System compositors and surfaces created by nested servers

Alan Griffiths alan.griffiths at canonical.com
Mon Jun 15 14:49:53 UTC 2015


On 15/06/15 15:38, Kevin Gunn wrote:
> Hey Alan - 
> For #1, I would think it's easy to conceive of use cases where you
> might have a system level arbiter that might want to have, for
> instance, multiple user sessions in a spread potentially.
> Maybe this means that the surfaces are still full screen, but just
> resized for such a view?
> in which case I'd still agree with you.

Yes, from the POV of the nested server its surfaces remain fullscreen
even when they are transformed by a spread by the host.

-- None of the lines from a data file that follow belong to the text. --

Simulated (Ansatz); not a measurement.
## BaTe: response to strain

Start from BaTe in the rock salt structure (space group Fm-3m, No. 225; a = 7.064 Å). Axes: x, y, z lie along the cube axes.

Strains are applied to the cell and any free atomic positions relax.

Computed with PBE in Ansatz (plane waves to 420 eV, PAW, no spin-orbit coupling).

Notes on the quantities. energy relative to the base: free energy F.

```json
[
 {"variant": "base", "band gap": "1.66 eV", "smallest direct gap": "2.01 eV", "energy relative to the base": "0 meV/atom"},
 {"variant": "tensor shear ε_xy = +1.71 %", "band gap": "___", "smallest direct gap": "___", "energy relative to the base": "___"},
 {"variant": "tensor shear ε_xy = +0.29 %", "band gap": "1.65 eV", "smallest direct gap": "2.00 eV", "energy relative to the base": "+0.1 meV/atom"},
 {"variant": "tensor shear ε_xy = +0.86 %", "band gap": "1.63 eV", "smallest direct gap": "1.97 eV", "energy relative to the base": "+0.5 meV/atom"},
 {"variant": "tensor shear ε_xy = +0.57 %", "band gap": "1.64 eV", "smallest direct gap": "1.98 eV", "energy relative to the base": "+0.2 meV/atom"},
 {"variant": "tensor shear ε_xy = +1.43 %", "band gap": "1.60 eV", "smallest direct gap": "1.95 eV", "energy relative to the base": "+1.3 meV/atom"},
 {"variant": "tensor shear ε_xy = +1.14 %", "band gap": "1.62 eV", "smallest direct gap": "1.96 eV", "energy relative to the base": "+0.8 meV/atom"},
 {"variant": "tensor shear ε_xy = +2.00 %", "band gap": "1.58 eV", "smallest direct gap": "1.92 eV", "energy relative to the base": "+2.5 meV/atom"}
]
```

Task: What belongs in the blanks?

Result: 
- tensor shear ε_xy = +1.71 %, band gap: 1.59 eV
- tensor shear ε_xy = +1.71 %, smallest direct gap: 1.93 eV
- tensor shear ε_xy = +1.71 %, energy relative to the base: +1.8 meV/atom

> Hard to say if as we split the greeter out, it might take on more
> shell like nature and have non-full screen elements to it. For now,
> though, I think it sounds like a reasonable limitation.
>
> And we are just talking about limits with respect to
> unity-system-compositor? emphasis on the "unity"....it's always been
> viewed as something specific to unity. Now, if we're talking about
> building in limitations to the host compositor of a nested config in
> general (applicable to any shell/ui)...I'd want to know more. Like how
> hard would we make it to then break this paradigm later?

Code that use Mir can always provide its own WindowManager, so what
we're providing is a bunch of helpful default behaviours that we think
appropriate to a system compositor. I've stolen what I think is generic
from USC and left the "chatting" it does with the display manager as a
configuration option (I've a WIP branch for USC that proves this).